Saturday, August 13, 2016

Does failure pay the rent?





Not sure if it is the sludge of summer, the end-ish flavour of things, the Trump crap which really depresses me and even makes me anxious and depressed, or what. But I am fed up about certain things, and one of them is the Disguised Ad.

I'm seeing it all over Facebook now, maybe because it's the slow season. An author will post an article about, say, Trump's latest insane comment, and include a remark something like, "As I wrote in my fourth novel, Ten Tigers Ascending, the proletariat often blindly heed the inchoate prognostications of a demigogue to incite the fomentation of narcissistic monocracy." What he means is, "my novel says that too, only better". 




This particular novel didn't say any such gobbledygook, but this particular author MUST keep dropping in little references to his work to keep it alive in the minds of his readers. It's like product placement in the movies.  And what about "I was so deeply humbled to receive the Man Booker Award"? Humbled. I don't know about that. I would not blame the person for turning cartwheels of joy, but why not admit it?

My own novels fell flat, to say the least, and did not do well financially, though I still have no regrets in writing them. Generally speaking, they were well-reviewed. But those good and sometimes great reviews are just a pain to me now, because my novels never went anywhere. As always, the brass ring was snatched away from me just as I brushed it with the tips of my fingers.

I cannot tell you how long this has been going on.




My hope is that people will take my books out of the library and read them. I honestly don't care two figs about sales, but it would be nice if someone read them. I have no way of keeping track of this, so I have to go on faith. I am so sick of this having to hustle, to pitch, to drop in these little references so that my work will always be on my (potential, perhaps chimeric) readers' minds. 

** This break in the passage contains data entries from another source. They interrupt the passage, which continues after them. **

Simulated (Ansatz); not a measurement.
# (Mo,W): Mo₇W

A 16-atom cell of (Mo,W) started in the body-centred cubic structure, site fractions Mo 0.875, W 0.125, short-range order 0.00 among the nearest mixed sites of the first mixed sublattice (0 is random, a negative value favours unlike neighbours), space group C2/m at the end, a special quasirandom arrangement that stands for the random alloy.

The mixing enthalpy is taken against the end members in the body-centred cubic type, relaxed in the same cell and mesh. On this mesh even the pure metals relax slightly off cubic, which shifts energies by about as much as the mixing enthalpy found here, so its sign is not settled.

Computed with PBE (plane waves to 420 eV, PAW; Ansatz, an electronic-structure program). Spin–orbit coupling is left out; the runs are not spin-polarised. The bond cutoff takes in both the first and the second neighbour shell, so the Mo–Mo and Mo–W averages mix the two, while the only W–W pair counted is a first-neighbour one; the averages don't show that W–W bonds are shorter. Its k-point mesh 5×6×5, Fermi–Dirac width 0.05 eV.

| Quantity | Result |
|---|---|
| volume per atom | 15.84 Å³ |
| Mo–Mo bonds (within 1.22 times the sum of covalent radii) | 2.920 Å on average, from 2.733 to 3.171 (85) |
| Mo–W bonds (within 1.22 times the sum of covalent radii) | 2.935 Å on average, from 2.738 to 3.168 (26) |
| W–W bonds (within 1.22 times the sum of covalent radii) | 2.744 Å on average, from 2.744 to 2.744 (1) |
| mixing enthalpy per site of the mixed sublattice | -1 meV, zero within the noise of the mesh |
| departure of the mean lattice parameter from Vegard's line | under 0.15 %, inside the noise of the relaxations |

Social media is bad, but internet culture generally is bad for making you feel BAD, badder than bad, unless you have "numbers": views, followers, hits of some kind. I never have, except for the occasional, baffling, much-read post. But most of them have only a handful of readers. Am I supposed to feel bad about that? I'm not going to stop doing it, at least not yet, because as of this writing I still feel like doing it. And that's why I continue. 




But at this point, on this day, at this moment, I feel fed-up and realize I won't ever have any appreciable level of "success" in the eyes of the world. I too have to hold up billboards for my work, but I try to keep it to this blog (with the same title as the third novel - did you notice?) and the separate Facebook page I set up for it. I've done what I wanted to and given it more than my all, and according to all those trite memes, this guarantees ultimate, shining success. Even if it doesn't, failure is just a "learning experience".

This strikes me as compassionate lying, so we/others don't feel so bad about screwing up or doing badly. Falling short. But the truth is, no matter how great the learning experience, there is no way that failure can pay the rent.